You are viewing a plain text version of this content. The canonical link for it is here.
Posted to users@jackrabbit.apache.org by Dennis van der Laan <d....@rug.nl> on 2009/12/11 11:29:23 UTC

bundle PM versus db PM

Hi,

There's a bundle.OraclePersistencemanager and a
db.OraclePersistenceManager. I think I read somewhere the bundle PM is
newer and you might want to migrate towards this. The clustering
documentation on the wiki shows an example using the
db.OraclePersistenceManager. Should we use the bundle PM instead of the
db PM? What's the difference? And should the javadoc not contain some
information about how these two implementations relate to one another?

Regards,
Dennis

-- 
Dennis van der Laan


Re: bundle PM versus db PM (and clustering)

Posted by Alexander Klimetschek <ak...@day.com>.
On Mon, Dec 14, 2009 at 10:16, Dennis van der Laan
<d....@rug.nl> wrote:
> Alexander said he thinks a FileSystem is not used, in conjunction with a
> SimpleDB PM (my configuration at the moment), so it would be save to
> just switch to a local filesystem implementation. He pointed me to [1],
> which says FileSystem is only used by some parts of Jackrabbit.
> I checked the database and I see entries in the globally shared
> filesystem (records for /meta/rootUUID, /meta/rep.properties,
> /namespaces/ns_reg.properties, /namespaces/ns_idx.properties and
> /nodetypes/custom_nodetypes.xml).

Yes, that's a reason why the FileSystem is still required. Since these
files are per-repository (or per-node), they must not be shared in the
database when a cluster is used. That was the definition of "private"
(see below). Using a LocalFileSystem for that is the simplest
solution, however, you need to back these files up as well.

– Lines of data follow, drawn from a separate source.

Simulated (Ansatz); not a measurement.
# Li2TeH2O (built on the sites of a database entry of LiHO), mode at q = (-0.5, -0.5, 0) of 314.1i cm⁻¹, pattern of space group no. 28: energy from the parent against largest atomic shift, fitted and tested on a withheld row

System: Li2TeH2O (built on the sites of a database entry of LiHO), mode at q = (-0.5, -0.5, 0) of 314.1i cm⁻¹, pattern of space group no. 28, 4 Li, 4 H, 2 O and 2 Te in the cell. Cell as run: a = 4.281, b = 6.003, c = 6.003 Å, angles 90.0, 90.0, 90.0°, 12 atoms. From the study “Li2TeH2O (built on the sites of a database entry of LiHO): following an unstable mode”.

Also, these files contain data that is changed not very often, hence
this part is not performance critical.

> The persistence manager FAQ [2] says BundlePMs are usually the fastest,
> and are used in conjunction with either a LocalFileSystem or a
> DbFileSystem, so according to this it seems a FileSystem is still needed.

A persistence manager is free to chose whether it uses the configured
Jackrabbit FileSystem or not. That's another reason why it is still in
the repository.xml configuration. However, all modern bundle PMs don't
use it (or at least not if blobs are used, which shouldn't, as a
datastore is better for that).


> The clustering documentation [3] states each cluster node needs its own
> (private) FileSystem and all nodes must store their data in the same
> globally accessible location.

As noted above: private == separate schema if DbFileSystem is used on
the same db, or simply LocalFileSystem

> When I have one cluster node with a repository which already has some
> data, and I add a new node to the cluster with a different DbFileSystem,
> after the new node has updated its state and is in sync with the
> repository, when accessing the repository through the new node I get an
> exception the node does not know my custom namespace configuration. When
> using the same DbFileSystem configuration for all nodes, I don't get
> this exception and all seems to work well... But it doesn't feel right,
> because I don't know what the effects might be. If I would use a
> database-bundle-PM in a cluster setup, do I need a shared (Db)FileSystem
> or would it be better to use a local filesystem and do I have to
> configure my custom nodetypes on every cluster node separately?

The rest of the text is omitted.